Thursday, March 15, 2018

Speculative titles: Pat Benatar - "Hell is for children" (Part two)

Just in case you didn't read Part One of this post and didn't watch the lyric video of the album version of "Hell is for children," or even if you did and have forgotten how excellent a song it is (and how great Pat Benatar is), then check out this amazing live version.



Ok, so I ended Part One with a discussion of the inappropriateness of the advice "forgive and forget" when applied to child abuse. The idea was that while being able to "forgive and forget" is nice if you are able to do so in a healthy way, the nature and circumstances of child abuse in particular render that ability problematic, to say the least. "Forgive and forget" thus becomes one more mechanism by which abusers can get away with their awful deeds and by which the categories of good and bad, love and hate, get distorted, and with them goes the language we use to talk about them. Benatar provides examples of this with lines like:

"Be daddy's good girl and don't tell mommy a thing
Be a good boy and you'll get a new toy."

To us, the context warps the phrases "daddy's good girl" and "Be a good boy" into something horrifying, and yet to the children, who don't know any different, these meanings are normal. This is literally a warping of what "good" and "bad" mean. This connection between ignorance and the normalization of suffering is, as I said before, part of what makes hell particularly suited to children, i.e., for them.

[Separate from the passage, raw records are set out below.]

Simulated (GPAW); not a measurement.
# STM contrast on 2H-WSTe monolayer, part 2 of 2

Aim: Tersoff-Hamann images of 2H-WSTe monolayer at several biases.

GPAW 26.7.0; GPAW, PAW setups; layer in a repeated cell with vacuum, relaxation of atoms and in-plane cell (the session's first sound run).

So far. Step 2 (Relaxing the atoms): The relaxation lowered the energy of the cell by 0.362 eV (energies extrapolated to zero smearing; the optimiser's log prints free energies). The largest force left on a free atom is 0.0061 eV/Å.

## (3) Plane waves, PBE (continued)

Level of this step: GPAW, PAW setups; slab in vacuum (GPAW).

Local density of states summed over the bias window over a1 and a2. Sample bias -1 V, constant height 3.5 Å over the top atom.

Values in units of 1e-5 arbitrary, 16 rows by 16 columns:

But this way of looking at the issue also opens the door to the other idea implicit in the phrase "hell is for children," namely, that the very idea of hell (the standard-issue Christian version in particular) is for children in the sense that it is essentially a childish notion insofar as it is enmeshed in the "developmentally-stunted" concepts of love and pain that we see in the song.

Now, without getting into discussions of the difference between "Hell," "Gehenna," "Hades," "Sheol," or "Tartarus" (to name a few), or with the modern attempt to turn hell into some kind of metaphor for "a state of utter alienation from God," what I'm talking about when I say "hell" is the idea of an afterlife in which the dead are punished with eternal torment. The most common version of this is the cartoonish picture of lakes of fire and brimstone populated by red devils wielding pitchforks. This idea didn't come out of nowhere, it has occupied a prominent position in Western Christian consciousness for centuries. While people nowadays may not endorse this version of hell, and some may agree that it is a bit childish, the idea behind it, namely, eternal punishment in the afterlife, is still going strong. And it is this core idea, not simply the fire and pitchforks deployment of it, that I ultimately take issue with.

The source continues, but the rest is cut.